Record numbers of Venezuelan migrants have been crossing into the United States in recent months, posing a new border challenge for the Biden administration and raising concerns that more of the nearly 6 million people displaced from the South American nation could be heading north.

U.S. authorities intercepted 13,406 Venezuelan migrants along the Mexico border in October, the highest one-month total ever and more than double the number taken into custody in August. The influx includes Venezuelans who left their homes years ago for Colombia and other countries in the region, as well as more recent emigrants fleeing violence, economic collapse and authoritarian rule.

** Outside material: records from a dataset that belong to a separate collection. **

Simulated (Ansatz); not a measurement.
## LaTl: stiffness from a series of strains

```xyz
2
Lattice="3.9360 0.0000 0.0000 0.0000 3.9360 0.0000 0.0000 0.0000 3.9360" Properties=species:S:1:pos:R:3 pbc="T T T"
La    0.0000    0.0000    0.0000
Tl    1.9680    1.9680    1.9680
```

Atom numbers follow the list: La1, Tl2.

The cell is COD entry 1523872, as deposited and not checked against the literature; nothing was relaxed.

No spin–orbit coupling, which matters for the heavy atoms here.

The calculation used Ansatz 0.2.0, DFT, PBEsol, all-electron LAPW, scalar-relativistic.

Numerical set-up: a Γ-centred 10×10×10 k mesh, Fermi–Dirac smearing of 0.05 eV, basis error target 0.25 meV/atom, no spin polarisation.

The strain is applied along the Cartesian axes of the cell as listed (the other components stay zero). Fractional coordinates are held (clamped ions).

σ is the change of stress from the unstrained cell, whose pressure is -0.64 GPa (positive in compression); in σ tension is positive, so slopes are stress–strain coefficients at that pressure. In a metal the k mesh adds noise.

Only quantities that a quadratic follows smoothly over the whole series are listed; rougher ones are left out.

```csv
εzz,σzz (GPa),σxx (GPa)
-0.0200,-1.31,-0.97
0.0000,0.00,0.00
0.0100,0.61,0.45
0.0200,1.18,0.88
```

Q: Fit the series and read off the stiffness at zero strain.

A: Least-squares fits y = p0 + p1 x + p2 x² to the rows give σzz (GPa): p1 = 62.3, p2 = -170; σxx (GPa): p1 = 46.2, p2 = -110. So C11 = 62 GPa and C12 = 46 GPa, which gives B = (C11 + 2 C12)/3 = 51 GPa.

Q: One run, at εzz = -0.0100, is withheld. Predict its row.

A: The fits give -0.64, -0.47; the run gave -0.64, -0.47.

The U.S. government does not recognize Venezuelan leader Nicolás Maduro as the country’s legitimate president, limiting the ability of U.S. Immigration and Customs Enforcement to send migrants back.

As a result, nearly all of the Venezuelans crossing the Mexican border are being released into the United States. ICE carried out just 150 deportations to Venezuela between October 2020 and August 2021, a period when nearly 40,000 Venezuelans crossed the U.S. border illegally, according to agency statistics.

Those figures contrast with the treatment of Haitian migrants, whom the Biden administration has expelled en masse since September using the Title 42 emergency public health law. Last month fewer than 1 percent of Venezuelans were expelled under Title 42, while 48 percent of Haitians were returned.

“This is a hard one for the administration,” said Andrew Selee, president of the nonpartisan Migration Policy Institute in Washington. “They don’t want to send people back to Venezuela. At same time, if Venezuelan nationals are allowed in, it creates incentives for others to try.”